Over the last week, we’ve all been taken back to the tragic events that took place 10 years ago on Sept. 11. We all remember exactly where we were and how we felt that day and in the days that followed.
The image that sticks out in my mind was a sign of hope.
The New York Mets hosted the Atlanta Braves on Sept. 21 in the first sporting event in New York after the attacks. It was an emotional night that saw Mike Piazza hit a two-run homerun in the bottom of the 8th that gave the Mets the win.
At any other time, it would have been just another ball game. But on that particular night, it showed that terrorism couldn’t stop Americans from going on with their lives. It gave hope to the 41,000+ New Yorkers in Shea Stadium, and the millions around the country, that we would prevail.
It proved James Earl Jones’s famous monologue in the movie “Field of Dreams” to be true.
“Baseball has marked the time….it’s a part of our past. It reminds us of all that was once good and it could be again.”

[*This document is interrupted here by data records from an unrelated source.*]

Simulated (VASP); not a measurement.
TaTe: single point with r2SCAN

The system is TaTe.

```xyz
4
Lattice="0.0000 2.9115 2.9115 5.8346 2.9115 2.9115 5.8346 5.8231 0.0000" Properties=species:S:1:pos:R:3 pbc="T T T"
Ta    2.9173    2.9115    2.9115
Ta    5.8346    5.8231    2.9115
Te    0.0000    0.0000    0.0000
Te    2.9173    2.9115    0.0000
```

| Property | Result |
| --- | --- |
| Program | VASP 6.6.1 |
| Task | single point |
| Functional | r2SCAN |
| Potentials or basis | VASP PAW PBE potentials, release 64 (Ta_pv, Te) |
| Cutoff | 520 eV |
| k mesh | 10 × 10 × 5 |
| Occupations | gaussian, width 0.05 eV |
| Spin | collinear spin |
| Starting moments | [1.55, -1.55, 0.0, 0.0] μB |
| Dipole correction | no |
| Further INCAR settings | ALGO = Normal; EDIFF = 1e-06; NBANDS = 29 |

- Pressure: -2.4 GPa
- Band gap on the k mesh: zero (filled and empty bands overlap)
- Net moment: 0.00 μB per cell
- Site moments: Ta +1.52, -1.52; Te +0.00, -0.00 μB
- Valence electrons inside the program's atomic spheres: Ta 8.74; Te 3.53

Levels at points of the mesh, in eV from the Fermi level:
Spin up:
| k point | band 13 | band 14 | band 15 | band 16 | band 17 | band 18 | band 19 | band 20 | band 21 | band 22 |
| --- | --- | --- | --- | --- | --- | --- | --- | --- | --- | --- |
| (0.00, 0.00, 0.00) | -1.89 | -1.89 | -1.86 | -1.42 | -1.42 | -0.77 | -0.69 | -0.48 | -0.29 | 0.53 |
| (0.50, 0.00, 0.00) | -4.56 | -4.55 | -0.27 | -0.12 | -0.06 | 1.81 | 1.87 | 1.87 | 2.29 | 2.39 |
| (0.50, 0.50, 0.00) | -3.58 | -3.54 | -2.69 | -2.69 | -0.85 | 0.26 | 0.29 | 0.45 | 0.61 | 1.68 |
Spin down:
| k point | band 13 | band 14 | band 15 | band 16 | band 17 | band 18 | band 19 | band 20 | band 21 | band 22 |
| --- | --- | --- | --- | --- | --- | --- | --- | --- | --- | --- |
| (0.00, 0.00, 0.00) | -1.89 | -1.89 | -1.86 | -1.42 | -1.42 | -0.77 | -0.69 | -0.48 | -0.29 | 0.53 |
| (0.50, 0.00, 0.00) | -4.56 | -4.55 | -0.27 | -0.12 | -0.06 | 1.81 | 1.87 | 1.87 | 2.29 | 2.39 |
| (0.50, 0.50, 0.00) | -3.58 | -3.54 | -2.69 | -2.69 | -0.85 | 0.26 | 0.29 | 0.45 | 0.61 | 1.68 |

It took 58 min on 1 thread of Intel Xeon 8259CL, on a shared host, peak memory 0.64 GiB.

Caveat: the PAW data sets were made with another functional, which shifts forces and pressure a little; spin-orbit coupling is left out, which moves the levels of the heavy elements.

Flash forward to this past Sunday, the 10th anniversary.
The entire sporting community set aside the time and dedicated their pregame activities to remember the fallen.
One especially touching scene came from Citi Field, the new home of the New York Mets. New Yorkers once again came out to remember.
A huge American flag carried by first responders and children of 9/11 victims covered the outfield, bagpipes played “Taps” and thousands of fans held candles. It was a sight that could give anyone chills.
Add the chants of “USA! USA!” in the back ground as John Franco, a native New Yorker and former Mets pitcher, threw out the first pitch to his former teammate Piazza.
Add the tears in the eyes of Bobby Valentine, Mets manager from 1996 to 2002, as he started commentary and it all made it a moment many will never forget.
What should have been a monumental night of remembrance was somewhat tarnished.
Major League Baseball and Commissioner Bud Selig ordered that the Mets not wear the NYPD and FDNY caps that they wore during the pregame festivities in accordance with their uniformity laws.
They were also given this order in 2001, but refused to abide by it due to wanting to honor the first responders.
That was the plan Sunday night as well, but Major League Baseball officials took the caps from them before the game.
It is ridiculous that Selig couldn’t make an exception for this game. Even the highly unpopular NFL commissioner Roger Goodell gave players a free pass this weekend to honor those who lost their lives.
This is in New York, the city that suffered the deadliest terrorist attack ever on American soil, and you don’t let that team wear hats to support the first responders?
This is the same league that lets the San Diego Padres wear hideous camouflage uniforms and the Houston Astros wear throwback jerseys that could hurt your eyes if there’s enough light.
The Mets aren’t the best team in their city and haven’t been for a long time, but that one night 10 years ago, they not only represented New York, they gave hope that everything would be normal again in this country.
Bud Selig and Major League Baseball made a great effort league-wide to pay tribute to the memories of those lost, but this incident left a sour taste in mouths around all of baseball.